Koch-Antiqua is a serif typeface intended for decorative and display use, designed by Rudolf Koch and published by the Klingspor Type Foundry from 1922 onwards. It is a delicate face with a low x-height, intended for decorative printing rather than for extended body text.[1]

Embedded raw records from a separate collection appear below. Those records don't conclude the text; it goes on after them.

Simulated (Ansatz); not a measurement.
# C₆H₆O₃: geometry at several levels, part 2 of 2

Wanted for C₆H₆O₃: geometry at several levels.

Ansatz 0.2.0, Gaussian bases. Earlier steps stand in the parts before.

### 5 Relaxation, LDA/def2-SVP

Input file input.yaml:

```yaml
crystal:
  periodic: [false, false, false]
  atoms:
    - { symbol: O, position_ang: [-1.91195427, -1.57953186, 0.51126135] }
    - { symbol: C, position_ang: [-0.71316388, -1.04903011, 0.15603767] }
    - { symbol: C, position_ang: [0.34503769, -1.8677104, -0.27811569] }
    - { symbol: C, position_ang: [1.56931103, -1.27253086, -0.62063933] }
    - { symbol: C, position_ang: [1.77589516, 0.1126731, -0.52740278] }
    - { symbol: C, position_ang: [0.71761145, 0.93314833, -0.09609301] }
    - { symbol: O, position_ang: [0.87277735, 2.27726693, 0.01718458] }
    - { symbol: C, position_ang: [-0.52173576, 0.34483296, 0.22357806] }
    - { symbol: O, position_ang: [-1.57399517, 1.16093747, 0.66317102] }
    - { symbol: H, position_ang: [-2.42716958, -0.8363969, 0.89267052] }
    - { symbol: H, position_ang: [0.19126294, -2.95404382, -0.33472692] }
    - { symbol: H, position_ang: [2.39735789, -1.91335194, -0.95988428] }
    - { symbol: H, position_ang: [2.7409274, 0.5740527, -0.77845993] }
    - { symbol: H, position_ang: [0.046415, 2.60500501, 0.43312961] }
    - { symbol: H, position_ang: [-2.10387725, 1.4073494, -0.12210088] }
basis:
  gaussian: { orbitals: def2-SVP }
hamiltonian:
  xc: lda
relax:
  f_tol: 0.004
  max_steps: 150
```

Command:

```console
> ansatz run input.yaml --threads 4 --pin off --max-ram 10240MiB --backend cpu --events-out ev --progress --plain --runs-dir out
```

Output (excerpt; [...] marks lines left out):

Koch-Antiqua was Koch's first roman or "Antiqua" type (the kind generally used in western Europe, as opposed to blackletter writing) and achieved considerable attention both in Germany and abroad. It was exported under the names Locarno and Eve. Walter Tracy described it as "a highly individual design" that "reveals the working of a fastidious mind and a skilful hand . . . perfectly suited to express in print the idea of elegance."[1]

Family

Koch-Antiqua was released in several weights:

  • Roman: the regular weight and the only style digitised by Linotype.
  • Kursiv: a mixture of a true italic (in which the letters take handwriting forms) and oblique (simply slanted, as in the a). The capitals have a line drawn in them at larger sizes, an effect that in Tracy's words "only a designer thoroughly familiar with the elaborate capitals of some of the older German gothic lettering, and uninhibited by the traditions of roman and italic, would apply."[1][lower-alpha 1]
  • Bold (groß) and bold italic: A more "carved" design.[1]
  • Oberlängen: Double-height capitals and letters with ascenders, making the lowercase look even smaller and more delicate.[5]
  • Decorative capitals: Zierbuchstaben, inline capitals, and Initialen, floral designs created by Koch's associate Willi Harwerth.
  • Fett: Extra-bold weight.

A number of unauthorised imitations were later created by American Type Founders under the names of Rivioli and Paramount.[6][7]

Digitisations

Koch-Antiqua has never been fully digitised, but a number of releases of some of the weights have been created. According to Paul Shaw, Eva Antiqua is the most complete digitisation, which also adds digitisations of the bold weights of the ATF knockoff font Paramount.[8] None of the releases available as of 2011 include the decorative and extra-high letters of the original.[5] At least one freeware implementation uses the Zierbuchstaben as its basis.[9]

References

  1. 1 2 3 4 Tracy, Walter. Letters of Credit. pp. 153–173. Retrieved 19 December 2016.
  2. Vervliet, Hendrik D. L. (19 December 2013). Post-Incunabula en Hun Uitgevers in de Lage Landen / Post-Incunabula and Their Publishers in the Low Countries: Een bloemlezing gebaseerd op Wouter Nijhoff's L'Art typographique uitgegeven ter gelegenheid van het 125-jarig bestaan van Martinus Nijhoff op 1 januari 1978 / A selection based on Wouter Nijhoff's L'Art typographique published in commemoration of the 125th anniversary of Martinus Nijhoff on January 1, 1978. Springer. pp. 142–4. ISBN 978-94-017-4814-8.
  3. Vervliet, H. D. L. (1968). "Lambrecht's Bourgeois Italic". Sixteenth-Century printing types of the Low Countries. Houten: Hes & De Graaf. ISBN 9789061948599.
  4. Lambrecht, Joos (1539). Refereynen int vroede... Ghent: Joos Lambrecht. Retrieved 25 March 2017.
  5. 1 2 Shaw, Paul. "Overlooked Typefaces". Print magazine. Retrieved 2 July 2015.
  6. Loxley, Simon. "Font Wars: A Story On Rivalry Between Type Foundries". Smashing Magazine. Retrieved 20 March 2016.
  7. Allan Haley (15 September 1992). Typographic Milestones. John Wiley & Sons. pp. 69–76. ISBN 978-0-471-28894-7.
  8. "Eva Antiqua". MyFonts. Speice Graphics. Retrieved 26 December 2016.
  9. Steffman, Dieter (2005). "Koch-Antiqua Zier". DaFont.com. Retrieved March 5, 2018.
  1. Although presumably an independent invention, Koch was not the first to think of combining italic with blackletter inline capitals: the idea was used somewhat chaotically by Ghent printer Joos Lambrecht in the introduction to a book of 1539, which also introduced roman type to the Low Countries.[2][3][4]